In the ncbirths dataset, test if there is a significant difference in length of pregnancy between smokers and non-smokers.
Write hypotheses
\(H0: \mu1-\mu2 = 0\) \(HA: \mu1-\mu2 \not = 0\)
Test by confidence interval or p-value and decision
#This stores smokers and nonsmokers subsets
smoker <- subset(ncbirths, ncbirths$habit == "smoker")
nonsmokers <- subset(ncbirths, ncbirths$habit == "nonsmoker")
#Finds the mean for the smokers and non smokers
mean.smoker <- mean(smoker$weeks, na.rm = TRUE)
mean.nonsmokers <- mean(nonsmokers$weeks, na.rm = TRUE)
#finds the standard deviation for smokers and non smokers.
sd.smoker <- sd(smoker$weeks, na.rm = TRUE)

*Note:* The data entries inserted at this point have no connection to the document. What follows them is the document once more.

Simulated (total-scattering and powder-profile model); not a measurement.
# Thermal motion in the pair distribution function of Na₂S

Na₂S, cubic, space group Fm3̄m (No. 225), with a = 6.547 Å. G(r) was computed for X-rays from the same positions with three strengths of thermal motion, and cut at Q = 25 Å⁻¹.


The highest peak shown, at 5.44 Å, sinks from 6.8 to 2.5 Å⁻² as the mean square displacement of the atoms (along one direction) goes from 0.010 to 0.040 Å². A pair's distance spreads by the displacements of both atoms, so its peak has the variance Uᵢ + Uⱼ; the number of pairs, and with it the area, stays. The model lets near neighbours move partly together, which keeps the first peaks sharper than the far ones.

sd.nonsmokers <- sd(nonsmokers$weeks, na.rm = TRUE)
summary(ncbirths$habit)
## nonsmoker smoker NA's
## 873 126 1
#Finds the standard error
SE <- sqrt((sd.smoker^2/126)+(sd.nonsmokers^2/873))
#Finds test statistic
(((mean.smoker)-(mean.nonsmokers))-0)/SE
## [1] 0.5190483
#Probability of getting the test statistic
pt(0.5190483, df = 125, lower.tail = FALSE)*2
## [1] 0.6046448
Decision: The p-value is above 0.05 so we fail to reject the null hypothesis.
c.Conclusion
There is not sufficient data to suggest that there is significant difference in length of pregnancy between smokers and non-smokers.
Conduct a hypothesis test at the 0.05 significance level evaluating whether the average weight gained by younger mothers is more than the average weight gained by mature mothers.
Write hypotheses
\(H0: \mu1-\mu2 = 0\) \(HA: \mu1-\mu2 \not = 0\)
Test by confidence interval or p-value and decision
#Young mother and mature mothers subset.
y.mothers <- subset(ncbirths, ncbirths$mature == "younger mom")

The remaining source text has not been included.